Tek-Tips is the largest IT community on the Internet today!

Members share and learn making Tek-Tips Forums the best source of peer-reviewed technical information on the Internet!

  • Congratulations biv343 on being selected by the Tek-Tips community for having the most helpful posts in the forums last week. Way to Go!

Reconciliation utility needed - find difference in long list of recs

Status
Not open for further replies.

DwayneS

Instructor
Mar 29, 2002
70
Accounting user. Novice+ vb programming skills. Using Access 2003 for lots of accounting tasks and records.

I need a utility routine to help with a common reconciliation problem. I have a known difference in a table of thousands of entries (as many as 200,000).

I have a difference, say 12,218.13. The difference should be in one item, but often it is in more than one item. What I would love to be able to do is evaluate the long list of items for "candidates" that either (1) add up to the difference I'm looking for, or (2) Find two amounts, when subtracted from each other yield the difference.

I've done a fair amount of Access and vb work, but I don't know how to approach this. I think it's a logical problem, not technical.

Any ideas how I might be able to accomplish this without ending up with something that runs 24 hours?

Dwayne Streeter, CPA, CITP
 
Dwayne,

Is there some way for you to narrow down the search parameters? It looks to me like you've stepped into the world of combinatorial mathematics. As fascinating as it may be, it's not much fun.

Find two amounts, when subtracted from each other yield the difference.

Finding the difference of the first value compared to all others means 199,999 calcs. Plus the second value adds 199,998 calcs, plus the 3rd, 4th, ... 200,000th.

Probably the quickest check would be a query that subtracts your 'variance' from each value and then uses DCount() to see if that value exists in the original field.
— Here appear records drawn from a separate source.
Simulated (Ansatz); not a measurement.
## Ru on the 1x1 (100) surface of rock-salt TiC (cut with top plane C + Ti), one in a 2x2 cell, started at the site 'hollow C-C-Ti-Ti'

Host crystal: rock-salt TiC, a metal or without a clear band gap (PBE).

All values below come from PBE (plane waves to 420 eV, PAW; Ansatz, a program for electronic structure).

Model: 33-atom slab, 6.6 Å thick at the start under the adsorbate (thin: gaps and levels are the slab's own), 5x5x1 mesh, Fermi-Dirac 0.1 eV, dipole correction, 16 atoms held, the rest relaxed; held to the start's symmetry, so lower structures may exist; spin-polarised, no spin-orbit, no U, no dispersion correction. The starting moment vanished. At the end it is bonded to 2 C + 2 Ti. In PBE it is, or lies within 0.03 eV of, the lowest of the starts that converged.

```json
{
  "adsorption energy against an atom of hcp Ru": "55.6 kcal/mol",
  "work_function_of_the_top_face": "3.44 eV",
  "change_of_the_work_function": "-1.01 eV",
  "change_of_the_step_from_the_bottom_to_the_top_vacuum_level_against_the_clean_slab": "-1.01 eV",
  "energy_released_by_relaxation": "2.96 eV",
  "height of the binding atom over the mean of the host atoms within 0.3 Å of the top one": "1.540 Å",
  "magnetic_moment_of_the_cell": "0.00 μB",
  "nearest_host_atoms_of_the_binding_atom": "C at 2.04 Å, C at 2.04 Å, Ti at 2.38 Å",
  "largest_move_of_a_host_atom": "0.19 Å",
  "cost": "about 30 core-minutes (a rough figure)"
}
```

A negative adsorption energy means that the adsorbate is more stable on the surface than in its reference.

I don't have a fix on your table structure or how you determine the discrepancy, but something along the lines of the following may help.

Code:
SELECT myVal, myVariance, myVal - myVariance AS myCompare, DCount("*","tblValues","[myVal] = " & Abs(myVal - myVariance)) AS myReturn 
FROM tblValues;

If myVal - myVariance = zero, then your discrepancy is equal to an existing value. If the DCount returns a value greater than zero, then your discrepancy is equal to the sum of two of the values.


HTH


John






When Galileo theorized that Aristotle's view of the Universe contained errors, he was labeled a fool.
It wasn't until he proved it that he was called dangerous.
[wink]
 
First of all BoxHeads approach will not work due to floating point arithmetic. First thing to remember is 2 - 1 = 1, but 2.0 - 1.0 may not equal 1.0. You can read about doing subtraction between floating point numbers.

Therefore you need this
Code:
Public Function myRound(ByVal Number As Double, Optional ByVal NumDigitsAfterDecimal As Integer = 0) As Double
  myRound = Fix(Number * (10 ^ NumDigitsAfterDecimal) + (0.500000000001 * Sgn(Number))) / (10 ^ NumDigitsAfterDecimal)
End Function

If you had a super powerful computer here is your solution
Code:
SELECT B.ID, B.dblValue, A.ID, A.dblValue, Abs(myRound([A].[dblValue]-[B].[dblValue],3)) AS Diff
FROM tblValue AS B, tblValue AS A
WHERE (((A.ID)<>[B].[ID]) AND ((A.dblValue)<>[B].[dblValue]) AND ((Abs(myRound([A].[dblValue]-[B].[dblValue],3)))=[Enter Value]));

However, since this does a cartesian product you would have N*(N-1) records. Close to 400 million.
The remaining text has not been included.